My ex-boyfriend and I broke up about a month ago. I’ve been pretty depressed and anxious ever since. And my mom just found out I failed 3 of my classes last tri, and she said she’s gonna take my phone and car away if I don’t get better grades. That really worries me because my music is on my phone and I rely on my music daily. Everything’s getting a lot harder to deal with. If I see him in the cafeteria at school, I get sick to my stomach and I usually don’t end up eating very much, if at all. I feel like a failure. A disappointment. A mistake. I feel like the only thing I’m good at is letting people down. I don’t know why they have such high expectations of stupid little me. I’ve never cut, but I’m getting so damn close. I want to reach out to friends, but I’m really worried that they’ll look at me differently. I guess that’s why I’m here. I’m looking for support/help.
3 comments
HI musicsavesme: I’ve stood in your shoes in a school cafeteria feeling exactly the same. I got through it, albeit poorly, by just pushing forward. It isn’t too late to salvage your grades. Since music is freedom of a sorts for you, then work towards keeping your music. I’m sorry your mother is taking this route in lieu of sitting with you and help you work through this, but unfortunately she doesn’t have an owners manual for you.
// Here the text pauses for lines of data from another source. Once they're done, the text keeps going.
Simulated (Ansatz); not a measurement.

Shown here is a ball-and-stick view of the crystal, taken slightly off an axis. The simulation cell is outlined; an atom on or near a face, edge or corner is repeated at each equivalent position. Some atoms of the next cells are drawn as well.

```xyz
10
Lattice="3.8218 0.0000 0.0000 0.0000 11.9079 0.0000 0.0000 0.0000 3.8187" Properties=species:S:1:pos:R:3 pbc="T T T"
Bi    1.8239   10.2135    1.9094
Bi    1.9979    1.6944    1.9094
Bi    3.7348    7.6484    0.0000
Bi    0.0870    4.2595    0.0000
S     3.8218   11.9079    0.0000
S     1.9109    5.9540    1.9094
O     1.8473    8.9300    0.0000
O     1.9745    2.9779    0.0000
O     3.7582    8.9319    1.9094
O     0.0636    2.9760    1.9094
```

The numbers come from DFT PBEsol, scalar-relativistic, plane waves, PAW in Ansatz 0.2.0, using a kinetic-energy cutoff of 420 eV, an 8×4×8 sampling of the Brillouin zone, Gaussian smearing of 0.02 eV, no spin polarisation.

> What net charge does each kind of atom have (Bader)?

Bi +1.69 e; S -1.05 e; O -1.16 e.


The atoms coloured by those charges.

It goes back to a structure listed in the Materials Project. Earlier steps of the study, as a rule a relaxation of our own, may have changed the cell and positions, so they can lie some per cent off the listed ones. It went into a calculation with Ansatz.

Giiiirl… I’m a lot older than you and I can still relate to the break up thing. It doesn’t feel good no matter how old you are. Sometimes I just can’t stop the feeling of just wanting to die because of my heartache. I’m sorry you’re going through a lot. You’re not alone here.
I’m really sorry about your ex, that sucks. whatever the reason is for breaking up, I seriously doubt it was all your fault or that you only let people down, even though it feels like that.
also please don’t start cutting, it’s really hard to stop and I have to worry constantly about hiding scars. whatever is driving you to this believe me that cutting will only make it harder in the long run.